Attend to precision. Mathematically proficient students try to communicate precisely to others. They try to use clear definitions in discussion with others and in their own reasoning. They state the meaning of the symbols they choose, including using the equal sign consistently and appropriately. They are careful about specifying units of measure, and labeling axes to clarify the correspondence with quantities in a problem. They calculate accurately and efficiently, express numerical answers with a degree of precision appropriate for the problem context. In the elementary grades, students give carefully formulated explanations to each other. By the time they reach high school they have learned to examine claims and make explicit use of definitions.
Model with mathematics. Mathematically proficient students can apply the mathematics they know to solve problems arising in everyday life, society, and the workplace. In early grades, this might be as simple as writing an addition equation to describe a situation. In middle grades, a student might apply proportional reasoning to plan a school event or analyze a problem in the community. By high school, a student might use geometry to solve a design problem or use a function to describe how one quantity of interest depends on another. Mathematically proficient students who can apply what they know are comfortable making assumptions and approximations to simplify a complicated situation, realizing that these may need revision later. They are able to identify important quantities in a practical situation and map their relationships using such tools as diagrams, two-way tables, graphs, flowcharts and formulas. They can analyze those relationships mathematically to draw conclusions. They routinely interpret their mathematical results in the context of the situation and reflect on whether the results make sense, possibly improving the model if it has not served its purpose.

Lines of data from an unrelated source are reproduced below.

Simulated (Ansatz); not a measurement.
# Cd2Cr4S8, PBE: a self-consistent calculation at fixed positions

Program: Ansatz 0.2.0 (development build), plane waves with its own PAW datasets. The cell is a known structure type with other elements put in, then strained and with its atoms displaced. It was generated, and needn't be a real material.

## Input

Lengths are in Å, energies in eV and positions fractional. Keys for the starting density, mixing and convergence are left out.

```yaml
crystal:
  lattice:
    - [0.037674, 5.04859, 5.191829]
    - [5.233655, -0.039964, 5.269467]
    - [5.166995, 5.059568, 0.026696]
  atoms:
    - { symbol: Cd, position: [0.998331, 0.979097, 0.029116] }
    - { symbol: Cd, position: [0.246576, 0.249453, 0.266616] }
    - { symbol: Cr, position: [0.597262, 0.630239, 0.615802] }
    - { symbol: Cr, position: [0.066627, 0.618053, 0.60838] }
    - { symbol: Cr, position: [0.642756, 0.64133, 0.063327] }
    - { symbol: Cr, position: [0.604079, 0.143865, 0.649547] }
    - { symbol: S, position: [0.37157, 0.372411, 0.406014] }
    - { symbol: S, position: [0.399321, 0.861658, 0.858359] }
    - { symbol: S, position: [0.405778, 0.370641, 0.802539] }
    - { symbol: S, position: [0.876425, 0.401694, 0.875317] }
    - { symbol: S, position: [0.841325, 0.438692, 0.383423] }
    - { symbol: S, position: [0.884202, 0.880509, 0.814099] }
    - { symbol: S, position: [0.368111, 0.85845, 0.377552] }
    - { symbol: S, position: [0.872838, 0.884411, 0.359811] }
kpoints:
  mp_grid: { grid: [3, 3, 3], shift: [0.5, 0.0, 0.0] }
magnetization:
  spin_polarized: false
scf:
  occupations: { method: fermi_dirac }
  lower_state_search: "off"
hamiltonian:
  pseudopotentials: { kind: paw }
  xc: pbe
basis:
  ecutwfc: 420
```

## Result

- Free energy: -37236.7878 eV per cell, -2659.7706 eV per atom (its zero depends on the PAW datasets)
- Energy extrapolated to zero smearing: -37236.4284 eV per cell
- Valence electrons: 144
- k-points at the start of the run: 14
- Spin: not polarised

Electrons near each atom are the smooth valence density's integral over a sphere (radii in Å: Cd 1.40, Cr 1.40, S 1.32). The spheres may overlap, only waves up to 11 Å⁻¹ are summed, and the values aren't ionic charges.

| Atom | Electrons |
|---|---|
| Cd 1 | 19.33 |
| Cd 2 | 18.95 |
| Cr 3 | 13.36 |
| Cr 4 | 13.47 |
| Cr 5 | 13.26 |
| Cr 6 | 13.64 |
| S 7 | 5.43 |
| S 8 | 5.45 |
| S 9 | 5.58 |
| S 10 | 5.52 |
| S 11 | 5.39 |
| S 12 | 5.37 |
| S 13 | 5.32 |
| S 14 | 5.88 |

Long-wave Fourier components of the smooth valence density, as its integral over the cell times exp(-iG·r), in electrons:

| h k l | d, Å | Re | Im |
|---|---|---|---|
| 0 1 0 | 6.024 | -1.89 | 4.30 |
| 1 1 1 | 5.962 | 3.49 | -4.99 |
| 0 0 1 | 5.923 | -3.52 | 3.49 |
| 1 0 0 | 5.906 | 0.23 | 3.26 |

Construct viable arguments and critique the reasoning of others. Mathematically proficient students understand and use stated assumptions, definitions, and previously established results in constructing arguments. They make conjectures and build a logical progression of statements to explore the truth of their conjectures. They are able to analyze situations by breaking them into cases, and can recognize and use counterexamples. They justify their conclusions, communicate them to others, and respond to the arguments of others. They reason inductively about data, making plausible arguments that take into account the context from which the data arose. Mathematically proficient students are also able to compare the effectiveness of two plausible arguments, distinguish correct logic or reasoning from that which is flawed, and-if there is a flaw in an argument-explain what it is. Elementary students can construct arguments using concrete referents such as objects, drawings, diagrams, and actions. Such arguments can make sense and be correct, even though they are not generalized or made formal until later grades. Later, students learn to determine domains to which an argument applies. Students at all grades can listen or read the arguments of others, decide whether they make sense, and ask useful questions to clarify or improve the arguments.
Reason abstractly and quantitatively. Mathematically proficient students make sense of quantities and their relationships in problem situations. They bring two complementary abilities to bear on problems involving quantitative relationships: the ability to decontextualize-to abstract a given situation and represent it symbolically and manipulate the representing symbols as if they have a life of their own, without necessarily attending to their referents-and the ability to contextualize, to pause as needed during the manipulation process in order to probe into the referents for the symbols involved. Quantitative reasoning entails habits of creating a coherent representation of the problem at hand; considering the units involved; attending to the meaning of quantities, not just how to compute them; and knowing and flexibly using different properties of operations and objects.
Make sense of problems and persevere in solving them. Mathematically proficient students start by explaining to themselves the meaning of a problem and looking for entry points to its solution. They analyze givens, constraints, relationships, and goals. They make conjectures about the form and meaning of the solution and plan a solution pathway rather than simply jumping into a solution attempt. They consider analogous problems, and try special cases and simpler forms of the original problem in order to gain insight into its solution. They monitor and evaluate their progress and change course if necessary. Older students might, depending on the context of the problem, transform algebraic expressions or change the viewing window on their graphing calculator to get the information they need. Mathematically proficient students can explain correspondences between equations, verbal descriptions, tables, and graphs or draw diagrams of important features and relationships, graph data, and search for regularity or trends. Younger students might rely on using concrete objects or pictures to help conceptualize and solve a problem. Mathematically proficient students check their answers to problems using a different method, and they continually ask themselves, "Does this make sense?" They can understand the approaches of others to solving complex problems and identify correspondences between different approaches.